Does the chipset act as a "gateway" to the system bus?

Question

I am trying to understand how exactly the main memory and peripheral devices like NIC, video card, hard disk, USB, etc. are physically or electrically connected to the system bus. Pasting here the diagram from the linked Wikipedia page:

Now based on this basic diagram, I initially thought that the RAM copper pins and peripheral copper pins are in direct physical contact with the system bus copper wires, I mean, literally copper-to-copper connection. But upon further googling it seems that the RAM and peripherals are instead connected to a chipset, which in turn is the one connected to the system bus?

So if I am to include the chipset in the basic diagram, this is how I imagine it:

Is this correct? If yes, then does the chipset act like a "gateway" to the system bus for memory and peripherals similar to a gateway in computer networks? If not, then please correct the diagram and my understanding. Thank you.

Answer 1

I am trying to understand how exactly the main memory and peripheral devices like NIC, video card, hard disk, USB, etc. are physically or electrically connected to the system bus.

From your link:

The system bus approach is obsolete in the modern personal and server computers

So you're reading a historical article about computing in decades past. Modern computers tend to integrate most of the functions of the chipset into CPU itself. This CPU is already a decade old, but is representative of how many 2023 processors work:

Source

Instead of a system bus external to the processor there is an internal bus that connects the caches of the individual cores together along with external interfaces such as the IMC (memory controller), PCIe (graphics and storage) and QPI (which is now mainly used in servers to connect multiple CPU sockets but historically connected the chipset). What people refer to the chipset now typically is essentially just a PCIe device with a bunch of common controllers integrated (USB, LAN, PCIe switch for more ports, etc).
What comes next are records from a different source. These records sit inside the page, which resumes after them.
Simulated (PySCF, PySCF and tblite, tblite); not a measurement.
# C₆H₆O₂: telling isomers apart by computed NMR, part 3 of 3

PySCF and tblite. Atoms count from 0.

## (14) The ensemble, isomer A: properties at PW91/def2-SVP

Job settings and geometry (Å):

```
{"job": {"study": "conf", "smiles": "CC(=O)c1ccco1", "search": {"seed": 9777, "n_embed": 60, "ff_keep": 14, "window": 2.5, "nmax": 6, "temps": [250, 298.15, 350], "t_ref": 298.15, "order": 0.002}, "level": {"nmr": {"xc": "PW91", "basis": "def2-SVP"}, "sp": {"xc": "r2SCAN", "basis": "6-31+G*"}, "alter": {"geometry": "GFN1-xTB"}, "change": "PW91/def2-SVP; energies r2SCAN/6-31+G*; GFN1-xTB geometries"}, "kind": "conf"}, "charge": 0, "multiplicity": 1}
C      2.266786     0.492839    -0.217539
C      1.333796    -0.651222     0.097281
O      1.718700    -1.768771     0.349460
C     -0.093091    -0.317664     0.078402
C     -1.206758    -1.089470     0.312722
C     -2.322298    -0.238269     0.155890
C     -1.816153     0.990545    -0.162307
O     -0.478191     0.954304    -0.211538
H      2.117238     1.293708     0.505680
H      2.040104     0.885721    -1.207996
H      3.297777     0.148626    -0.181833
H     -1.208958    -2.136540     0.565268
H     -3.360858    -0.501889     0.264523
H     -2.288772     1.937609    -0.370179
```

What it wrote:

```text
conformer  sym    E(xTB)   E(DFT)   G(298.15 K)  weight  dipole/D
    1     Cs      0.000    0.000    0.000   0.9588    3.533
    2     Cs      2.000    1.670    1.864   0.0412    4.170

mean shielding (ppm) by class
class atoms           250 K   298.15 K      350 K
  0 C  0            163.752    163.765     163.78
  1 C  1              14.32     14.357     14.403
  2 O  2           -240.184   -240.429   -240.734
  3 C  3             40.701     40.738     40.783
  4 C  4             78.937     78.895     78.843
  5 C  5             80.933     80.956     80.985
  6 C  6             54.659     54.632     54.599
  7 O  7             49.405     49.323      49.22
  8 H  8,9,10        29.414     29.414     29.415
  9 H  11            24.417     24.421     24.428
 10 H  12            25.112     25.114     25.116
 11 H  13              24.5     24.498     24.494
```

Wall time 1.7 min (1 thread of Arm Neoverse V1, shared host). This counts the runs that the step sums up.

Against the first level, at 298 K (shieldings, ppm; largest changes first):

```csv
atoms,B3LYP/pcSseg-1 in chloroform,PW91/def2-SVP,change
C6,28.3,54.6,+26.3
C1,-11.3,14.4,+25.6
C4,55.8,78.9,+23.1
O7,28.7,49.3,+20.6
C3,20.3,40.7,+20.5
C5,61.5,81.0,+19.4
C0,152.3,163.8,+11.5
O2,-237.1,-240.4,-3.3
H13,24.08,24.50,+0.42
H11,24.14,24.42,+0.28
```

The "gateway" to the system is probably the PCIe interface, since ultimately most externally facing ports plug (PCIe slots, USB ports, ethernet, wifi, etc) into it. The internal bus (in this case the two rings for Intel) connects the PCIe devices to memory or CPU cores as needed.

Answer 2

I am trying to understand how exactly the main memory and peripheral devices like NIC, video card, hard disk, USB, etc. are physically or electrically connected to the system bus.

No single such bus exists in most modern application processor machines (i.e., in x86 PCs, Arm64 phones, etc). In other words, if it has a NIC and USB, it probably isn't based on an architecture with a system bus.

You need to read the second sentence in that article you linked to!

The technique was developed to reduce costs and improve modularity, and although popular in the 1970s and 1980s, more modern computers use a variety of separate buses adapted to more specific needs.

The main thing here is that CPU designers will not like buses, in the strict sense of the word "bus". When you're communicating with other cores (plural) and with multi-channel memory controllers and with DMA-capable PCIe root complexes, trying to force everything through a single bus that's shared between all of these is a bottleneck.

So,

1. buses are undesirable as they are a shared medium which becomes a bottleneck as soon as your architecture isn't based on the idea that the CPU controls everything and itself is the bottleneck (i.e., as soon as peripherals were able to do DMA, it was clear that system buses weren't going to cut it)
2. system-wide shared resources are essentially a no-go in systems with multiple equal actors (e.g., processor cores). All the modern interworkings between CPU cores and their peripherals (e.g. infinity fabric for AMD, QPI for intel) are based on point-to-point links – they're more similar to a switched ethernet than to say, ISA.

Internally in a CPU core, the idea of buses as drafted in 1970s era text books doesn't exist, as far as I can tell, in modern CPUs, either.